On 2 June 2015, the US Senate passed the Freedom Act, new legislation which replaced parts of the expired Patriot Act. The revision of, inter alia, those parts which dealt with telecommunication data and its surveillance, turned out to be necessary in order to restore the trust of the US public in their authorities after the Snowden revelations. According to the Freedom Act, it is prohibited for American authorities (e. g. the NSA) to collect mass data of data subjects. Against the background of the recently devastating decision taken by the European Court of Justice (ECJ) concerning the data transfer to the US under Safe Harbor, companies may ask whether by means of the legal changes a data transfer to the US is now possible again.

What was the content of the Patriot Act?

The Patriot Act, inter alia, dealt with the collection, storing and processing of telecommunication data. This meant for instance that the length of a telephone conversation, the location, the name, the address and the invoice of the telecommunication user could be stored and processed. Once the data was collected, American authorities had access to this data for further processing without any limitations.
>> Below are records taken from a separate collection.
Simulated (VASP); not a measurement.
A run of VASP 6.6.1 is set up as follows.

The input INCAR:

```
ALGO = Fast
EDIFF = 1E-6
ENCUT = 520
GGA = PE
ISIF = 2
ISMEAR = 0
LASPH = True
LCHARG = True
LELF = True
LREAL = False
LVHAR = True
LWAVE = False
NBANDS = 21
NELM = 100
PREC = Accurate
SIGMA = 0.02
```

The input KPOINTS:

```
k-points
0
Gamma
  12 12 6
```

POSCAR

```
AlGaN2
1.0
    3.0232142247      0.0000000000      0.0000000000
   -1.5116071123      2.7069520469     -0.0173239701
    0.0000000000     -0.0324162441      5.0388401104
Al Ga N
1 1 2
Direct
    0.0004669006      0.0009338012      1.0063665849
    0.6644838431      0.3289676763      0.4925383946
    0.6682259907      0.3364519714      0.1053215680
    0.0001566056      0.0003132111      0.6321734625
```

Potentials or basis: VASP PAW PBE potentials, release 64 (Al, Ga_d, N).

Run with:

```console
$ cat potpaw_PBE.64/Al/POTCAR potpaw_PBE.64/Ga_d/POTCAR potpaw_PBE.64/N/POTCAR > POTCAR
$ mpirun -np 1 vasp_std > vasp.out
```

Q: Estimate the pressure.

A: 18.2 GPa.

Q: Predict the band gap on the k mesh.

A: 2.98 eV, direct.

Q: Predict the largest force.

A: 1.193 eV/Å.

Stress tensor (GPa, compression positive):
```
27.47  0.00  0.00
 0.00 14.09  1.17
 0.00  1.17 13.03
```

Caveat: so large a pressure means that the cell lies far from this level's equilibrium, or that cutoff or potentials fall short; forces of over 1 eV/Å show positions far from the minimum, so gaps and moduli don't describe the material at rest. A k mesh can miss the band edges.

According to German and European law this data qualifies as personal data which is covered by data protection law. Processing of such data is, at least in Germany, only allowed if the data subject consented to it or if it is covered by a legal basis. Additionally, the country in which the data should be processed must provide for a data protection level which is comparable to the one of the EU. The latter was supposed to be the case for companies in the US which were certified under the Safe Harbor agreement. But exactly this agreement has been ruled invalid by the ECJ, in view of the lack of protection of data subjects against improper access to their data through American authorities which eventually caused the unlawfulness of data transfers to the US.

Relevant data protection changes through the Freedom Act

The question now arises if telecommunication data is better protected by the US Freedom Act (which stands for “Uniting and Strengthening America by Fulfilling Rights and Ensuring Effective Discipline Over Monitoring Act”). If this was indeed the case, probably one could argue that the required level of data protection is now in place and a new Safe Harbor agreement may be obsolete or at least easier to negotiate. But to the contrary: the Freedom Act does indeed contains changes, but these changes are not sufficient to raise the data protection standards to an acceptable level.

On a first read, the Freedom Act appears to be a positive development from a European Data Protection perspective. American authorities themselves are not allowed to store telecommunication data and they do not have a direct access to it anymore. But upon a closer look, this positive impression is soon blurred: telecommunication data is now stored directly with the provider and can be transferred to the authorities upon request. For this purpose, American authorities now at least have to demonstrate a specific cause, e.g. that a data subject is a potential threat. However, apart from that, there is no further restriction which limits the surveillance and processing of mass telecommunication data. The detour via the collection of the telecommunication data with the provider cannot limit the general concerns.

A step closer to data protection – but only one

The changes through the US Freedom Act are definitely a step in the right direction. But from a European data protection perspective, and also in view of the Safe Harbor ruling, the changes make no relevant difference. The criticism in the context of the Safe Harbor decision explicitly focussed on the mass collection and surveillance of data without any restriction for a specific purpose or the provision of legal means to appeal against an arbitrary processing of personal data. The Freedom Act does not help here. The Safe Harbor dilemma is not yet solved.

US Freedom Act vs. data retention in Germany

However, unfortunately there are similarities between the US Freedom Act and the recently introduced German Data Retention Act. One could even say that the differences are marginal. The Data Retention Act allows telecommunication providers to collect and store telecommunication data. Authorities can request access to the data through an order by a judge and subsequently process this data. In fact, only the judicial authorisation, the deadline to retain such gathered data and the existing legal means of redress are the only differences to the US legislation. Therefore, it remains open whether the new German Data Retention Act will be upheld in a judicial review. In 2010, the German Constitutional Court already once before declared a similar piece of legislation to be unconstitutional.